I recently needed to do repairs to my axles, and in the process of removing the upper axle bolts (on the drums), I managed to shear my brake line off. Being optimistic, I called a few parts stores, and not one carried pre-bent lines. I was sure the dealership could help me out, but I couldn't bring myself to find out how much they would actually charge, so I didn't even call them.

A friend told me that he had a REALLY difficult time bending his own lines. I undertook this project with his warning in mind. What I found is that it is NOT hard at all to do it yourself. It is just absolutely imperative that you take your time, triple-check estimations on angle and length, and go as slow as you can stand. This write-up isn't how to bend SPECIFIC brake lines, as they are all shapes, angles, lengths, and such, but rather an assortment of tips that I came up with to ease my process.

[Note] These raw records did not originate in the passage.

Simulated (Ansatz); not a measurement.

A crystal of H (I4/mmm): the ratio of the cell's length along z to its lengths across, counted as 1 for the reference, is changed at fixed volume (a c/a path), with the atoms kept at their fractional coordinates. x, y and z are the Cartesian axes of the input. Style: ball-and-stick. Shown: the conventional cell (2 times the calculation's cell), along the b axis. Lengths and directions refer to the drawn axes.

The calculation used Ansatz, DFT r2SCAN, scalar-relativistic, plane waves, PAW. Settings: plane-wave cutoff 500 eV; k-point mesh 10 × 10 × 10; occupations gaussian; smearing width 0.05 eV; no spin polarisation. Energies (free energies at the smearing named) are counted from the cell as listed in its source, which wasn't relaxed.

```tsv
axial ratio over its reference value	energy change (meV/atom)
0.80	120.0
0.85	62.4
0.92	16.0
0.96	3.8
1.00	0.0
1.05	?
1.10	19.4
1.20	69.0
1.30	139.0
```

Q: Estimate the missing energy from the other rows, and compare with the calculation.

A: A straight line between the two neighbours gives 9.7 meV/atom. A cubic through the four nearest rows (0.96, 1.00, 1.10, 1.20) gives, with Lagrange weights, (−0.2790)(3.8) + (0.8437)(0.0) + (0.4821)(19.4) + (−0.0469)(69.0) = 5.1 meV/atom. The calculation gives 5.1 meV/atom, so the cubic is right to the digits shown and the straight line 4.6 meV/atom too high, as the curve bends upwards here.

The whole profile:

First - Have the right tools.

Bend brake lines with ONLY line bending tools. They are cheap (mine was $13), and easy to use. Flare brake lines ONLY with a flaring tool. You can rent them at your local Checker, Schuck's, or Kragen Parts stores (and possibly others, I didn't call around about the Tools). The one I have, I rented from Checker for a totally refundable $30 deposit.

My primary weapons:

Click the image to open in full size.

The bender is a great tool. I don't have a lot of faith in off-brand tools, but I bought this one, and it worked GREAT. Powerbuilt brand, Checker Auto, $12.99.

My secondary weapon:

Click the image to open in full size.

To measure the length of line between bends, I used a flexible sewing measuring tape (only because the wife, after watching me eyeball the lengths, got me hers out of the house... what a woman!). It worked great, but you could substitute any manner of measuring device, even a yardstick!

Second - Buy the correct length/diameter of line and correct thread count fittings.

This step is self-explanatory, but this is also VERY important. Take a piece of line and a fitting to the parts store if you need to. Also, don't hesitate to bother the guys at the store until they let you match it up yourself if that makes you comfortable. And remember: Buying too long a piece is infinitely better than buying too little. I bought the longest one I could find, and I only ended up with about 2 inches of line on each end after the bends were all done!

Third - Bend and Measure WITH CARE.

Forming your line is the whole point of the operation, so be sure to measure as precisely as possible, bend SLOWLY and CONTROLLED, and triple-check if you aren't totally positive. My tips:

Measuring - Don't just measure the straight part of the line, you have to include the length that the bend takes up. It's the only way to do it accurately. To this end, I have created a visual aid representing how I did it to create proper dimension carry-over.

Click the image to open in full size.

Measure from apex to apex. Imagine that the line doesn't bend, rather that it continues straight until it meets the other straight piece of line. Their junction is your start point for accurate dimensions. Start with one point, then get the other. In the picture, you can see from my graphical addition that I plainly need 5 inches of line, from bend to bend. I used the edge of a screwdriver and, with LIGHT pressure, scored the line to get my dimension. You could also use a sharpie or some sort of marking device. A pencil might even work!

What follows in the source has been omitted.